A pilot scheme is kicking off this Friday which will trial adding age ratings to the start of online music videos. Vevo has already voluntarily committed to putting age ratings at the front of its video catalogue, with the UK arms of Sony, Universal and Warner Brothers all also voluntarily agreeing to the scheme. YouTube, by far the biggest video hosting platform, is also onboard, but has stated that technical challenges in implementing age ratings may delay a rollout.
It's a scheme that will be overseen by the music industry body the BPI, using ratings made familiar by the British Board of Classification, and is designed to protect younger viewers from violent and sexually explicit content that can sometimes slip under the radar. Initially, only artists signed to UK labels will be affected, so eyebrow-raising clips from the likes of Nicki Minaj (above) or Miley Cyrus will remain unchanged for now.

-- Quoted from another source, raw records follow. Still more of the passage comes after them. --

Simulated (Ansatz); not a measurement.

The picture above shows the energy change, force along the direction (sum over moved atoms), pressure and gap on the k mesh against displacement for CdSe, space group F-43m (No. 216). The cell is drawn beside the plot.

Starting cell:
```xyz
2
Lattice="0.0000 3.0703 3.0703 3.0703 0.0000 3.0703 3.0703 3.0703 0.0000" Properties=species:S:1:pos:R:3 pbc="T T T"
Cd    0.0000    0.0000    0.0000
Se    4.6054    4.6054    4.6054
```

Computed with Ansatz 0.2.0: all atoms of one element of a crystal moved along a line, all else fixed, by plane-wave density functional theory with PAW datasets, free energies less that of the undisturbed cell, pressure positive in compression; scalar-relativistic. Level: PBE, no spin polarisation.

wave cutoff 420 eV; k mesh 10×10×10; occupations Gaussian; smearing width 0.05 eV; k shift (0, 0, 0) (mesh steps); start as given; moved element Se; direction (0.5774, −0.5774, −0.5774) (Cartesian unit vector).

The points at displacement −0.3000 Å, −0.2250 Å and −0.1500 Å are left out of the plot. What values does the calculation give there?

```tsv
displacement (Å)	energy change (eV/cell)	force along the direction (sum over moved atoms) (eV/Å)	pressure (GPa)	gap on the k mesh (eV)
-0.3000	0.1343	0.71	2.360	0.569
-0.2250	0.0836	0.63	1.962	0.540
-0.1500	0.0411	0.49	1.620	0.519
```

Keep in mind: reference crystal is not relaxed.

In any case, big red "12", "15" or "18" video ratings wont appear at the front of clips anytime soon -- as the video hosting sites prepare their catalogues for any potential changes, viewers are unlikely to notice anything different until at least the end of the year. Even then age ratings may not become a permanent fixture, as is the nature of any trial. But this can only really ever be a good thing -- children will be protected from inappropriate content, while music video directors will be freed to work on any adult-themed clips that they desire, safe in the knowledge that their videos will be appropriately classified.